The big picture#
TL;DRthe 30-second version
- Concurrency = dealing with many tasks over the same period by interleaving them (taking turns). Parallelism = literally running tasks at the same instant. Concurrency is a structure; parallelism is a hardware capability.
- One core can only run one instruction stream at a time, so it creates the illusion of many tasks by switching between them fast — a context switch. That's concurrency without any parallelism.
- Parallelism needs multiple cores. With N cores you can truly overlap N tasks, so wall-clock time drops toward the length of the longest single task instead of the sum of all of them.
- More cores rarely means proportional speedup: work that can't be split, uneven task sizes, and time wasted blocked on I/O all leave cores idle. That ceiling is Amdahl's law, and it's why the sim's 'speedup' almost never equals the core count.
Everything below expands on these four points. Read the core sections top to bottom for the full mental model; the collapsible "Go deeper" boxes hold the advanced bits (threads vs async, race conditions, the math of speedup) you can skip on a first pass and come back to later.
Each cell is one time slice · only one task runs at any instant
Both cores run in the same instant
Start here: why the distinction matters#
A computer is always asked to do more than one thing at a time: serve many users, download a file while the UI stays responsive, run a background job while answering requests. The naive picture is 'it does them all at once.' But a single processor core is fundamentally sequential — it fetches one instruction, runs it, fetches the next. It cannot literally do two things in the same instant. So how does one core appear to juggle hundreds of tasks?
The answer is that it doesn't run them simultaneously — it interleaves them. It runs a little of task A, saves where it was, switches to task B, runs a little of that, switches back. The switches happen thousands of times a second, far faster than a human notices, so it looks simultaneous. That illusion is concurrency. Whether any of it is actually parallel — happening in the same instant — depends entirely on how many cores you have.
How a single core takes turns#
The component that decides who runs next is the scheduler. It keeps a set of ready tasks and hands the core to one of them for a short slice of time called a quantum (often a few milliseconds). When the quantum expires — or the task voluntarily gives up the core — the scheduler performs a context switch and gives the core to the next ready task.
- A task runs on the core until its quantum runs out, it finishes, or it has to wait for something (like disk or network).
- The scheduler saves that task's state — its registers, its place in the code — so it can be resumed exactly where it left off.

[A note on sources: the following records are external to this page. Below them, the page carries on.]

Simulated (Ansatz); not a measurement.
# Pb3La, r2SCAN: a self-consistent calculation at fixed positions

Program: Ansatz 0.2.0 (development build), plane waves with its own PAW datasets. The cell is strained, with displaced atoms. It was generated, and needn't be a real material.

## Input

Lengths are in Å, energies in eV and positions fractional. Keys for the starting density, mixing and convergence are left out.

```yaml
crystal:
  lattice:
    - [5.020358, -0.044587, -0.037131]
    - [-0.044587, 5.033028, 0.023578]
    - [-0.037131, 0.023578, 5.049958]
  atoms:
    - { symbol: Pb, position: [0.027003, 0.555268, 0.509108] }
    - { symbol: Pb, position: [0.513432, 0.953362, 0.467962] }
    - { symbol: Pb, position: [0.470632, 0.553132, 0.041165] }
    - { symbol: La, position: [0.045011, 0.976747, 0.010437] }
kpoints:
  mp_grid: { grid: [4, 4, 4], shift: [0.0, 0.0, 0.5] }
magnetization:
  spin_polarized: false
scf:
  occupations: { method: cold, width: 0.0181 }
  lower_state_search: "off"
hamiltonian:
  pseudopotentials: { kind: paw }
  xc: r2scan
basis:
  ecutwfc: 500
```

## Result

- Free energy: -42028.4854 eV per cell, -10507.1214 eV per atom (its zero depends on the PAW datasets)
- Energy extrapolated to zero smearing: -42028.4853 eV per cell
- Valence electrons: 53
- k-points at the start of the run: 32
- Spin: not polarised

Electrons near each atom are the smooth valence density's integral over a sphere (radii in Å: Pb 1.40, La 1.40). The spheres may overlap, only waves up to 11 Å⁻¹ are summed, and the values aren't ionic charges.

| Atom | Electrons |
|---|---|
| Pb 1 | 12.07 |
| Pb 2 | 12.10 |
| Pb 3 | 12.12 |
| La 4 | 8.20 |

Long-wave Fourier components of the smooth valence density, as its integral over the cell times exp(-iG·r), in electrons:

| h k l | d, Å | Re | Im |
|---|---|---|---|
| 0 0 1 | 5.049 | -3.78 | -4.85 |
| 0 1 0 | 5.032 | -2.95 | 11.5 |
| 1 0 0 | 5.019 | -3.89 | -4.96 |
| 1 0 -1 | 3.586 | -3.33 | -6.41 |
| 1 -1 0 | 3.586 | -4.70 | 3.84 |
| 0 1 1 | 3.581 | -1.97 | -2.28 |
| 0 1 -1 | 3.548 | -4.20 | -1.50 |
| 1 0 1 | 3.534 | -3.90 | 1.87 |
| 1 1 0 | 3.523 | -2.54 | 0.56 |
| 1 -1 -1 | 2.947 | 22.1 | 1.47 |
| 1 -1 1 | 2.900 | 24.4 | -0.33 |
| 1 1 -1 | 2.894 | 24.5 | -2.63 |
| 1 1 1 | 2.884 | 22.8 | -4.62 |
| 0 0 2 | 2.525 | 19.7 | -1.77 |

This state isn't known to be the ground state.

- It picks the next ready task (round-robin scheduling just rotates through them fairly so none is starved) and loads its saved state.
- The core resumes that task. Repeat thousands of times a second. To a human it looks like everything runs at once.
In the simulator's one-core scenario you can watch this directly: tasks A and B alternate, one tick each, and the schedule fills A B A B A B. Only one runs at any instant — that's the defining property of concurrency on a single core. Add a second core and the picture changes completely.
The cost model: speedup, utilization, and Amdahl's law#
Two numbers describe how well a schedule uses its cores. Serial time is how long the work would take on a single core — the sum of all the CPU work. Wall-clock time is how long the schedule actually takes from the first tick to the last. Speedup is serial ÷ wall-clock: how many times faster you finished by spreading the work out.
- On one core, wall-clock equals serial, so speedup is exactly 1× — interleaving rearranges the work but can't make it finish sooner. Concurrency alone buys responsiveness, not throughput.
- Add cores and wall-clock drops toward the length of the longest single task — never below it. Two equal tasks on two cores finish in half the time (2× speedup); that's parallelism paying off.
- Utilization is the fraction of available core-time actually spent doing useful work. Idle cores (no ready work) and blocked cores (stuck waiting on I/O) both drag it down — and low utilization is exactly why speedup falls short of the core count.
PredictYou run 5 tasks that each take 1 tick of CPU on a 4-core machine. Perfect parallelism would predict 5 ÷ 4 = 1.25 ticks. How long does it actually take, and what's the real speedup?
Hint: Can a single 1-tick task be split across two cores? What happens to the 5th task?
It takes 2 ticks, for a speedup of 2.5× — not 4×. Four tasks run together on tick 1, but the 5th can't be split, so it runs alone on tick 2 while the other three cores sit idle. The work didn't divide evenly across the cores, so utilization drops to about 62% and you get nowhere near the 4× the core count suggests. This uneven-split penalty is Amdahl's law in miniature, and it's the single most common reason adding cores disappoints.
Ways to actually achieve concurrency#
There's more than one way to structure a program to handle many tasks. They differ in who does the switching, how expensive a switch is, and whether they can use multiple cores. Treat this as a tour; the deep dive has the trade-offs.
- Threads — the OS scheduler gives each thread time slices and switches between them (preemptively). Threads can run on different cores, so they give you real parallelism — but each one costs memory, and switching between thousands of them is expensive.
- Async / event loop — a single thread juggles many tasks cooperatively: each task runs until it hits an I/O wait, then voluntarily yields so another can run. Switches are cheap (no OS involvement), so one thread can handle tens of thousands of connections — but it's concurrency on one core, not parallelism. This is Redis and Node.js.
- Multiprocessing — separate processes, each with its own memory, often one per core. True parallelism with strong isolation (a crash in one doesn't take down the others), at the cost of pricier communication between them.
Go deeperGo deeper: blocking vs non-blocking I/O, and why the event loop won
The blocking-vs-async scenario in the simulator is the crux. When a task makes a blocking I/O call — read from disk, wait on the network — a synchronous, single-threaded program is stuck: the one thread sits in that syscall doing nothing useful, holding the core hostage, and no other task can run. The sim shows this as 'blocked' core-ticks: time wasted holding a core while waiting.
Non-blocking (async) I/O fixes this. Instead of waiting, the task hands the I/O off and says 'wake me when it's done.' The single thread is now free to run other ready tasks during the wait. When the I/O completes, the event loop resumes the original task. The core stays busy with useful work the whole time — same one core, dramatically more throughput. That's the entire reason event-loop servers exist, and why the sim's async core finishes the identical workload sooner than the blocking one.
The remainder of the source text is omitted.